For those of us to who worked and believed in the OU, the news of its financial difficulties in the THE last week (OU posts £7M loss) made wretched reading. But the financial and recruitment issues are only part of the OU’s current problems, with a graduation rate now apparently down to only 13%
In a Brookings e-newsletter last month Ben Wildavesky, Director of Higher Education Studies at the Rockefeller Institute of Government in New York, wrote an article entitled ‘The Open University at 45: What can we learn from Britain’s distance education pioneer?’ Professor Wildavesky identified a number of critical OU innovations, but the one he picked out as ‘the OU’s biggest accomplishment’ was ‘Combining scale with personalization’. He noted that ‘for many students… this personal relationship with an instructor is the key’.

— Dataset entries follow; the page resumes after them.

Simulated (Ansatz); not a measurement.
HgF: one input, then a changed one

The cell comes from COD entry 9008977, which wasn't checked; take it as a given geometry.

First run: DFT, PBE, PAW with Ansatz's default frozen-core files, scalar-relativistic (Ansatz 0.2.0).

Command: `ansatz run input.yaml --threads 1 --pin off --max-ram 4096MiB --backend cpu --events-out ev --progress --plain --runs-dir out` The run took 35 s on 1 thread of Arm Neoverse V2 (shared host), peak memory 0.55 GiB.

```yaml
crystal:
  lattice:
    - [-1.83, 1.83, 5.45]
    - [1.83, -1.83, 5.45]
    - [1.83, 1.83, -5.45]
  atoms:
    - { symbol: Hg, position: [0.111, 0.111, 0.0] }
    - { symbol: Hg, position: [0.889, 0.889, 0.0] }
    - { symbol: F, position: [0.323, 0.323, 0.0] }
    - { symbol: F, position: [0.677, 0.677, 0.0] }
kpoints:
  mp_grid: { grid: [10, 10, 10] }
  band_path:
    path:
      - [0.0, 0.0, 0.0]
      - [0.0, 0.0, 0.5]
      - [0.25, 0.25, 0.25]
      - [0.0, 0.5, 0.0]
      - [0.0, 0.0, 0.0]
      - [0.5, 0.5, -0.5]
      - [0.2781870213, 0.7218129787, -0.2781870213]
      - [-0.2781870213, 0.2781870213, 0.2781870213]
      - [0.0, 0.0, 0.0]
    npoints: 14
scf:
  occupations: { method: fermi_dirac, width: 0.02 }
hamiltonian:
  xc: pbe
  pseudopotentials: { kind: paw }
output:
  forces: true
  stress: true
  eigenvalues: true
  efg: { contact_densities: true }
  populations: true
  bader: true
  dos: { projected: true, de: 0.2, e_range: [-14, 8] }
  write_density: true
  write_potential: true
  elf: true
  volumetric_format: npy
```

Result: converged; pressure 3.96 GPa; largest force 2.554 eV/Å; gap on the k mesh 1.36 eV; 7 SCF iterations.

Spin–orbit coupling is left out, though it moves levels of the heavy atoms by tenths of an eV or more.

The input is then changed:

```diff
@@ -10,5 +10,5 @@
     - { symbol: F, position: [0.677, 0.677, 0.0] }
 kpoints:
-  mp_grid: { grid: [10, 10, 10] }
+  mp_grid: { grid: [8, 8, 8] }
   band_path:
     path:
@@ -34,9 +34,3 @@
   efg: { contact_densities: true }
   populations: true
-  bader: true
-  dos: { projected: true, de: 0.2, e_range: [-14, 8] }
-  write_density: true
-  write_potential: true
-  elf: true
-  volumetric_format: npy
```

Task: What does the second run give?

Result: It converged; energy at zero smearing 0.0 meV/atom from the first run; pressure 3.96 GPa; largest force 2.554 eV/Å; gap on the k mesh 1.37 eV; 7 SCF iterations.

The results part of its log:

But the university appears to be continuing with the policies of the previous Vice Chancellor Martin Bean which are eroding that personalisation. The new policy of placing tutors in groups may mean that it’s likely that students will have less face-to-face time with their own tutor; increasing tuition group sizes (up to 100 students in one tutor group is possible) will also make it harder for students to have a individual relationship with their tutors. And the new OU ‘Student Support Teams’ can never be personal in the way Professor Wildavesky means.
In addition older OU colleagues will remember that the OU had a role called a ‘Tutor-counsellor’, whose job was to support students throughout all their modules to graduation. This was abolished on the grounds of both financial cost, and a finding that only about 10% of students had the same T-c throughout their study careers – largely because of staff changes. But both these arguments were fallacious: the cost argument because no-one looked into the financial benefits of increased student retention, and the continuity argument, because for that vital switch from first to second module (where most OU dropout now occurs), some 90% of students kept their T-c.